(New page: =Notes for Lecture 11, ECE662, Spring 2010, Prof. Boutin= == Maximum Likelihood Estimation (MLE) == ---- '''General Principles''' Given vague knowledge about ...) |
(No difference)
|
Revision as of 08:17, 11 May 2010
Notes for Lecture 11, ECE662, Spring 2010, Prof. Boutin
Maximum Likelihood Estimation (MLE)
General Principles
Given vague knowledge about a situation and some training data (i.e. feature vector values for which the class is known) $ \vec{x}_l, \qquad l=1,\ldots,\text{hopefully large number} $
we want to estimate $ p(\vec{x}|\omega_i), \qquad i=1,\ldots,k $
- Assume a parameter form for $ p(\vec{x}|\omega_i), \qquad i=1,\ldots,k $
- Use training data to estimate the parameters of $ p(\vec{x}|\omega_i) $, e.g. if you assume $ p(\vec{x}|\omega_i)=\mathcal{N}(\mu,\Sigma) $, then need to estimate $ \mu $ and $ \Sigma $.
- Hope that as cardinality of training set increases, estimate for parameters converges to true parameters.
Let $ \mathcal{D}_i $ be the training set for class $ \omega_i, \qquad i=1,\ldots,k $. Assume elements of $ \mathcal{D}_i $ are i.i.d. with $ p(\vec{x}|\omega_i) $. Choose a parametric form for $ p(\vec{x}|\omega_i) $.

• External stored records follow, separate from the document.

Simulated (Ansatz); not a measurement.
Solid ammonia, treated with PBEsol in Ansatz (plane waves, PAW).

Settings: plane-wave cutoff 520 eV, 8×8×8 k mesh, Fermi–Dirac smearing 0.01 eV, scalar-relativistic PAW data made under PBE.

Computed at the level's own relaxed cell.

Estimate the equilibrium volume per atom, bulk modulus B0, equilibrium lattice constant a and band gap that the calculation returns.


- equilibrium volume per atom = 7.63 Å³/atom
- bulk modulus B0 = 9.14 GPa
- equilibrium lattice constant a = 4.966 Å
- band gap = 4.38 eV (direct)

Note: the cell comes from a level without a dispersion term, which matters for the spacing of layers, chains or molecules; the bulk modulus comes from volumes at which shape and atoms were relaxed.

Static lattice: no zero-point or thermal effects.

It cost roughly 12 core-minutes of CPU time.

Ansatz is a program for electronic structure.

$ p(\vec{x}|\omega_i, \vec{\Theta}_i) $ where $ \vec{\Theta}_i $ are the parameters.
How to estimate $ \vec{\Theta}_i $?
- Consider each class separately
- $ \vec{\Theta}_i \to \vec{\Theta} $
- $ \mathcal{D}_i \to \mathcal{D} $
- Let $ N = \vert \mathcal{D}_i \vert $
- samples $ \vec{x}_1,\vec{x}_2,\ldots,\vec{x}_N $ are independent
So $ p(\mathcal{D}|\vec{\Theta})=\prod_{j=1}^N(p(x_j|\vec{\Theta})) $
Definition: The maximum likelihood estimate of $ \vec{\Theta} $ is the value $ \hat{\Theta} $ that maximizes $ p(\mathcal{D}|\vec{\Theta}) $.
Observe. $ \hat{\Theta} $ also maximizes $ l(\Theta)=\text{ln} p(\mathcal{D}|\vec{\Theta}) = \sum_{l=1}^N \text{ln} p(\vec{x}_l|\vec{\Theta}) $ where ln is the logarithm base of natural number $ e $.
$ l(\Theta) $ called log likelihood.
$ \hat{\Theta}=\arg\max_\vec{\Theta}l(\vec{\Theta}) $
If $ p(\mathcal{D}|\vec{\Theta}) $ is a derivative function of $ \hat{\Theta} \in \mathbb{R}^p $, the max can be obtained by $ \bigtriangledown_\Theta $ descent. Data does not have to be normally distributed to use this technique.
Example 1: 1D Gaussian with unknown mean
$ p(\vec{x}|\vec{\Theta})=\mathcal{N}(\mu,\Sigma) $ where $ \mu $ is unknown and $ \Sigma $ is known.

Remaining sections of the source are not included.